Nicole Blonsky Hairspray Interview

Nicole Blonsky Hairspray Interview


by Paul Fischer.
They say that in Hollywood it's tough to live out your dreams, but occasionally they come true in more ways than one. Just ask Nicole Blonsky, the delightfully effervescent and incandescent star of the film version of Hairspray, whose central portrayal of perennioal optimist Tracy Turnblad has audiences raving. In this 1960s, Baltimore-set musical, she has John Travolta as her mom and Michelle Pfeiffer as her nemesis. What more can a girl want? Blonsky talked to Paul Fischer.

Paul Fischer: You seem to be identical to this character in so many ways. You continuously have this smile on your face, happy all the time. Do you see an affinity between you and Tracy?

Nicole Blonsky: Absolutely. I think Tracy and I are very similar in the fact that she was just a seventeen year old girl with a big dream and I was just a seventeen year old girl with a big dream and my dream was to play here, you know. So I think it kind of just went. We got along. If there were two of us we probably would have been really good friends.

Paul Fischer: How exhaustive was the audition process? Were the many, many call-backs and that kind of thing?

Nicole Blonsky: Oh yeah. Many, many, many, many call-backs. It was about a five and a half month period in between initially auditioning and then getting the part. So it was a long process. But boy was it worth it.

Paul Fischer: What was the final audition? Was it the classic table of executives?

Nicole Blonsky: No, it was a big screen test. Big screen test and a big sound stage, hair, makeup, costume, put me right in there and said 'Do it'. And I said 'OK'. And that was the last step of the process.

Paul Fischer: So during this time you were working at a Cold Stone Ice Cream parlour.

Nicole Blonsky: I'm working at a Cold Stone part time and doing an internship for my high school and getting ready to go to senior prom and all that good stuff. And yeah, there's just a lot of cool stuff going on but nothing as cool as this. And the funny part was that I told nobody in my life other than my family that I had auditioned for Hairspray. So it was very interesting when I got the part. I was like 'OK, well how do I break the news to everybody' and it was like 'Well I have to do it before prom because I have to explain to everybody why we have to wait to go to prom because we have to watch ET! before we go', because that's when they were breaking the news so I was like 'Guys, we can't go to pre-prom. We have to stay home and watch ET!' And I came from a big group of theatre kids so, you know, Hairspray is our god. So being able to be in it, they were just dying that I got this opportunity.

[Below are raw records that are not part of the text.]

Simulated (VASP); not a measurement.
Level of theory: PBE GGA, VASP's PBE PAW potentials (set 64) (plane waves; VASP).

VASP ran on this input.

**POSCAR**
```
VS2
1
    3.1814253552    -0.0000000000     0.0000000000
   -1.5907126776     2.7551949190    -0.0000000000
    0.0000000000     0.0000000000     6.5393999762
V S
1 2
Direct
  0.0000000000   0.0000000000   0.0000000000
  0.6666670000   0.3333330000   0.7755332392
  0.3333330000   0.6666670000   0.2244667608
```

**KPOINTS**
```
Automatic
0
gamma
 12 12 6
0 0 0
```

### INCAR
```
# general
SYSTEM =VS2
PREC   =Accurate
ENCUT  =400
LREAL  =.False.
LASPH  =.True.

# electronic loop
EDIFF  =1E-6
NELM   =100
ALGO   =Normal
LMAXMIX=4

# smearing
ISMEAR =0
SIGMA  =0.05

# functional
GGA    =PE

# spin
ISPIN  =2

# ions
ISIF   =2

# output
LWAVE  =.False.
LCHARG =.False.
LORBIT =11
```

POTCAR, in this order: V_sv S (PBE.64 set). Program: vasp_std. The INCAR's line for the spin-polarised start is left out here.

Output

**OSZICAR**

Paul Fischer: How has your life changed - what kind of doors have opened up for you?

Nicole Blonsky: Life has definitely changed. I think it's changed in the sense that I travel a lot more and that I'm just - I mean I was always a happy person. I'm a firm believer in life is what you make it. So my parents always made life fun for me and amazing and I had a great childhood. But this is what I always wanted to do and now that I'm doing it, I'm just I think the happiest kid in the world.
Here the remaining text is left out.